While it’s all well and good for adults to speculate on how it can benefit recruits, the recruits themselves have yet to be educated on why the new period was enacted and how it will impact them.

“They don’t really tell us what’s going on,” Rivals250 tight end Leonard Taylor said. “They tell the coaches and the coaches are supposed to tell us but I think we should be more involved for sure when they’re coming up with rules that impact us.”

Taylor said he’s in favor of the rule, as did several other prospects surveyed about it. However, most said it’s not something they would likely utilize in their own recruitments.

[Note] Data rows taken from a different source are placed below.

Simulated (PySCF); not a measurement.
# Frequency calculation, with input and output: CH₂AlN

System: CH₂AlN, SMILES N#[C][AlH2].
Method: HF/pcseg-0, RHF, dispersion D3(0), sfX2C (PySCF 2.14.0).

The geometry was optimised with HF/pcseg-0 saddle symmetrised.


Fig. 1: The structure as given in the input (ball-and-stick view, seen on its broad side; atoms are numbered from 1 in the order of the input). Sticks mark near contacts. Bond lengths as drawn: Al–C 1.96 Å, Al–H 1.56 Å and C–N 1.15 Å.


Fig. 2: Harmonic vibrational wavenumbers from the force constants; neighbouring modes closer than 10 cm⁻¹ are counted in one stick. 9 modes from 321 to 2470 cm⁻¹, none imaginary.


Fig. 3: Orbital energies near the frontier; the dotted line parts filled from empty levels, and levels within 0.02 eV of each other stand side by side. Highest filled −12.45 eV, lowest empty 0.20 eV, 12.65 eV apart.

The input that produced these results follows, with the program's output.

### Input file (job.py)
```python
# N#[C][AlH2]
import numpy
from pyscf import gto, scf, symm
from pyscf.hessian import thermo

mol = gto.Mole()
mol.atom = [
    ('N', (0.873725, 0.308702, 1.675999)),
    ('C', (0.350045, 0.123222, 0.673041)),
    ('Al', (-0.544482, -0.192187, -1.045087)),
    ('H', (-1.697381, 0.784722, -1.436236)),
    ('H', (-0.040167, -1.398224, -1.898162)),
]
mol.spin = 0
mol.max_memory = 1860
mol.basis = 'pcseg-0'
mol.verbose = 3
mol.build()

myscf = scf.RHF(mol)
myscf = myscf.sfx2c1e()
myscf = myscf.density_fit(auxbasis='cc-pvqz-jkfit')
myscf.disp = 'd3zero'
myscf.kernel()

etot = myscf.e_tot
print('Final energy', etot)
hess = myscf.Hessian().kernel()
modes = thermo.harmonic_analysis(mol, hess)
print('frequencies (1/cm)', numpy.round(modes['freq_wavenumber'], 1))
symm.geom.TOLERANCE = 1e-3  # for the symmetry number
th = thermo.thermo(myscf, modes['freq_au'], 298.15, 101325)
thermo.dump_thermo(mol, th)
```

“I definitely wouldn’t be an early signee,” Stephen Herron, a 2019 Rivals100 defensive end, said. “Just the fact that I did my research and I thought about what if something happened where all the coaches got fired after bowl season? Then you’re [stuck], you can’t go through that. I’ll definitely take earlier official visits and I’ll go with that rule, but I don’t know about the early signing day.”

Herron said that while he’s well-versed in the new rule, the same can’t be said for many recruits.

“I feel like a lot of these dudes out here just know football,” Herron said. “They don’t know the background of football, so probably 75 percent of these dudes don’t know what it is.”


Class of 2019 Rivals100 Cincinnati (Ohio) Walnut DT Jowon Briggs is in that group that Herron described. Despite having offers from Michigan, Ohio State, Notre Dame and others, he doesn’t keep up on college football and didn’t know about the new rule.

The same goes for Rivals250 defensive back Kalon Gervin, who thought the rule just applied to early enrollees.

“I didn’t know you could sign if you don’t graduate early – that’s nice,” Gervin said when informed of the change. “I didn’t know that. I might think about that to get that over with.”

Three-star Michigan defensive end commit Aidan Hutchinson said he is aware of the rule and will consider signing early, but felt the changes might be in place to benefit schools more than prospects.

“I don’t really know many of the advantages of it,” Hutchinson said. “I guess you could sign early and get it out of the way, but I think it’s better for the school. The coaches would know that they have a solid commitment I guess? I don’t know — we’ll have to see how that plays out in December.”

As the signing period gets closer, knowledge is bound to spread. But one thing is for sure, prospects are resolute in saying they won’t be pressured to sign in December.

“I don’t really pay much attention to it because it doesn’t affect me,” four-star defensive lineman Tyreke Smith said. “ I’ll make my decision when I feel comfortable making it. I’m going to sign when I feel like I’m ready to sign and when I’m ready to go.”